In August 1946, Bennett saw the Sadler's Wells Ballet performing in Edinburgh and was inspired, at the age of seventeen, to enroll in ballet classes with Marjorie Middleton, one of his home city's leading dance teachers. To accept the bursary offered by Middleton, he successfully applied for a nine-month deferment of his military conscription. Despite his late start in dance classes, he showed promise of developing talent, and Middleton included him in the cast of her ballet The Four Horsemen of the Apocalypse, performed at the Edinburgh Ballet Club in 1948. Soon thereafter, Bennett joined the British Army and was ordered to London to study Russian and to be trained as a member of the Secret Intelligence Service (MI6). In that capacity, he was posted to Germany for the remainder of his two-year tour of duty.

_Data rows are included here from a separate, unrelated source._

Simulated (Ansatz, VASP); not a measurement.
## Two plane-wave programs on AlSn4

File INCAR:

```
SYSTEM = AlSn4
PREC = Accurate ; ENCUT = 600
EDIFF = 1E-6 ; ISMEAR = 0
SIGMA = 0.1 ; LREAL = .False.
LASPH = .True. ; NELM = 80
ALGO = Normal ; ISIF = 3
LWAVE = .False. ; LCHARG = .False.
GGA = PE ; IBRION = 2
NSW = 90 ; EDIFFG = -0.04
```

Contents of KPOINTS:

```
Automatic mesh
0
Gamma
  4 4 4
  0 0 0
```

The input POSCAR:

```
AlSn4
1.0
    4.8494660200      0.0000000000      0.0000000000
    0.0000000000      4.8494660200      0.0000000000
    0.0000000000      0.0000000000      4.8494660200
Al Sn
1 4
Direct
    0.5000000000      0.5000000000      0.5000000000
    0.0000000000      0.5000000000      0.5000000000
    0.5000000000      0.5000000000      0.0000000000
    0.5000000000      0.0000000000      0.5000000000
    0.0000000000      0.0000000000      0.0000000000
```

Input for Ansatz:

Upon completion of his national service in 1950, Bennett returned to London to join the British Foreign Office, responsible for monitoring the foreign affairs of the United Kingdom. In his spare time, he resumed his dance training at the Sadler's Wells Ballet School with Vera Volkova, who, nearing the end of her tenure there, recommended that he take classes with Marie Rambert at her school in Notting Hill Gate. Although Rambert claimed to have been initially unimpressed with the abilities of the pale, sandy-haired Scotsman, when she found herself in need of a tall male dancer a few weeks later, she sent for him and asked him to join her company. Faced with a choice between his secure job in the Foreign Office and the uncertain possibility of becoming a professional ballet dancer, Bennett took a risk and accepted Rambert's offer.
As a junior member of Ballet Rambert, Bennett made his debut on the professional ballet stage in April 1951 as the peasant Hilarion, the rejected suitor in Giselle, a role that required more acting than dancing. Rambert then took him under her wing and, within eighteen months, transformed him into a brilliant Albrecht, the danseur noble of the ballet. For the next five years, until 1957, Bennett danced with Rambert's company, appearing in both classic and modern works and creating a variety of roles for such inventive choreographers as John Cranko and Robert Joffrey. He also appeared occasionally with the Sadler's Wells Theatre Ballet, where in 1957 he was appointed a principal dancer. During his nine years with the Sadler's Wells company (later renamed the Royal Ballet Touring Company), he gained a large regional fan base. He was known for such classic roles as Siegfried in Swan Lake, Franz in Coppélia, and Florimund (Prince Dėsirė) in The Sleeping Beauty as well as for such expressive roles as the Poet in Frederick Ashton's Apparitions and the Husband in Kenneth MacMillan's The Invitation. In 1964, he returned to Ballet Rambert for one final year, during which he danced the technically difficult role of James in August Bournonville's La Sylphide.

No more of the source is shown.